1. A contactor, characterized in that, The contactor includes: The rectifier module is used to perform full-wave rectification on the input of the contactor during startup and half-wave rectification on the input of the contactor during holding. The electromagnetic module includes at least two coils. When the contactor is started, all two coils serve as starting windings. When the contactor is held, a portion of the at least two coils serves as a first holding winding, and another portion, together with the pulsating DC obtained by half-wave rectification, generates an inductive reactance as a step-down component and also serves as a second holding winding. A conversion module is connected to the rectifier module. The conversion module is used to output the full-wave rectified startup current of the rectifier module to the electromagnetic module when starting up, and to switch the rectifier module to half-wave rectification to obtain half-wave pulsating DC as the holding current output to the electromagnetic module when holding.

2. The contactor according to claim 1, characterized in that, The at least two coils are obtained by tapping the middle of a coil, and the number of turns on both sides of the tap is equal or unequal, and the magnitudes of the starting current and the holding current are adjusted based on the number of turns on both sides of the tap.

3. The contactor according to claim 1, characterized in that, The at least two coils are independent coils, each of the independent coils is connected in series, and the number of turns of each of the independent coils may be equal or unequal. The magnitudes of the starting current and the holding current are adjusted based on the number of turns of each of the independent coils.

4. The contactor according to claim 1, characterized in that, The conversion module includes a first position switch and a second position switch; The first terminal of the rectifier module is connected to the first terminal of the external AC power supply, the second terminal is connected to the first terminal of the electromagnetic module, the third terminal is connected to the second terminal of the first position switch, and the fourth terminal is connected to the first terminal of the second position switch; the first terminal of the first position switch is connected to the second terminal of the external AC power supply, and the second terminal of the second position switch is connected to the third terminal of the electromagnetic module. When the contactor is started, the first position switch and the second position switch are closed, the rectifier module performs full-wave rectification to obtain the starting current, and outputs the starting current to the electromagnetic module; When the distance between the moving iron core and the stationary iron core in the electromagnetic module is less than a distance threshold, the first position switch and the second position switch are opened in sequence, and the rectifier module switches to half-wave rectification to obtain pulsating DC as a holding current output to the electromagnetic module.

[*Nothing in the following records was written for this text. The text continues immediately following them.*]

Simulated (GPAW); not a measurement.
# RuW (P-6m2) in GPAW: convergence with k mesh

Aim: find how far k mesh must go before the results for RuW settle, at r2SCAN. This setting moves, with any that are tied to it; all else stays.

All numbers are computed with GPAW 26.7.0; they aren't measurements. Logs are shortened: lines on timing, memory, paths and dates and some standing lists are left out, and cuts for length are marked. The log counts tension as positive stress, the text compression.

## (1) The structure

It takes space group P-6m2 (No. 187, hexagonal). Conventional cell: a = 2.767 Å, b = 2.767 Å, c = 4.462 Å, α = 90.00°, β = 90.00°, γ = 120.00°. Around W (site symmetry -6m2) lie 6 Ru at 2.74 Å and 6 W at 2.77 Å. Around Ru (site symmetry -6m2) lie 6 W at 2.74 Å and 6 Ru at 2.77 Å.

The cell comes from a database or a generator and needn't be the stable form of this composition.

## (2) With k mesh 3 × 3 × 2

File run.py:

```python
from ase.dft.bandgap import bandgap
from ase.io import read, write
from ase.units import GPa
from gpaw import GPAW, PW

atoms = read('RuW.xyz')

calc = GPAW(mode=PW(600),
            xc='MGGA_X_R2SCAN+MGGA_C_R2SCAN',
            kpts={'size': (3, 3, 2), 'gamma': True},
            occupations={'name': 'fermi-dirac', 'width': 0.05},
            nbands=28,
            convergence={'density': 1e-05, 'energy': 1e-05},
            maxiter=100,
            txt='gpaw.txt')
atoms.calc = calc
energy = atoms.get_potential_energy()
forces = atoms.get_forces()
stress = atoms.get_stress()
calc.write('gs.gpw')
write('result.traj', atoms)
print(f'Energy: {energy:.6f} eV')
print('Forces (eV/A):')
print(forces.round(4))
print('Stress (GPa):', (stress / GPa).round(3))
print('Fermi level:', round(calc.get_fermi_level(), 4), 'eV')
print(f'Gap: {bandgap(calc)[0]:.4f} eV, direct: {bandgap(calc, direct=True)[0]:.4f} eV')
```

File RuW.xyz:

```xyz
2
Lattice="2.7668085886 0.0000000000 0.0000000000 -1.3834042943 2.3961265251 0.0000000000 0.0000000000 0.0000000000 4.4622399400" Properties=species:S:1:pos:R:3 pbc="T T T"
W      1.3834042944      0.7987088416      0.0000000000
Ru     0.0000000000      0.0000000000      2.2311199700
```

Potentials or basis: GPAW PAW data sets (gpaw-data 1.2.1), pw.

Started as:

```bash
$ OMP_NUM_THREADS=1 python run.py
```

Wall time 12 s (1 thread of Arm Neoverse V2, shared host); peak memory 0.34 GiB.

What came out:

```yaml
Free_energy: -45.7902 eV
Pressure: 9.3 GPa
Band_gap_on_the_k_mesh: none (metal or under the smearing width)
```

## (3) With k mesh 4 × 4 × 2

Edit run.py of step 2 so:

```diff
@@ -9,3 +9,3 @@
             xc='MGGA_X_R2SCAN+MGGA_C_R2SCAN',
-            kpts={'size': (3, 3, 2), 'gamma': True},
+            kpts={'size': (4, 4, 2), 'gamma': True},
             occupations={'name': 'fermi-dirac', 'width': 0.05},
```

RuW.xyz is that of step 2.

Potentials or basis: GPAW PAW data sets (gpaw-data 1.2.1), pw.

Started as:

5. The contactor according to any one of claims 1 to 4, characterized in that, The contactor also includes a first diode, the positive terminal of which is connected to the third terminal of the electromagnetic module, and the negative terminal is connected to the second terminal of the external AC power supply.

6. The contactor according to any one of claims 1 to 4, characterized in that, The contactor also includes a second diode, the negative terminal of which is connected to the first terminal of the electromagnetic module and the positive terminal of which is connected to the second terminal of the electromagnetic module. By recycling the electromagnetic energy generated by the pulsating DC current flowing through K1 and continuing through the second diode, the continuity of the electromagnet's attraction force when the half-wave pulsating DC current crosses zero is ensured. The second terminal of the electromagnetic module is the tap or connection point of the at least two coils.

7. The contactor according to any one of claims 1 to 4, characterized in that, The conversion module includes a first position switch and a second position switch; The contactor further includes a trigger head, which moves with the moving iron core of the electromagnetic module. During the movement of the moving iron core toward the stationary iron core of the electromagnetic module, the first position switch and the second position switch are sequentially opened by the trigger head.

8. The contactor according to any one of claims 1 to 4, characterized in that, The rectifier module is a bridge rectifier circuit.

9. The contactor according to any one of claims 1 to 4, characterized in that, The electromagnetic module includes two coils.

10. An electrical device, characterized in that, Includes the contactor as described in any one of claims 1 to 9.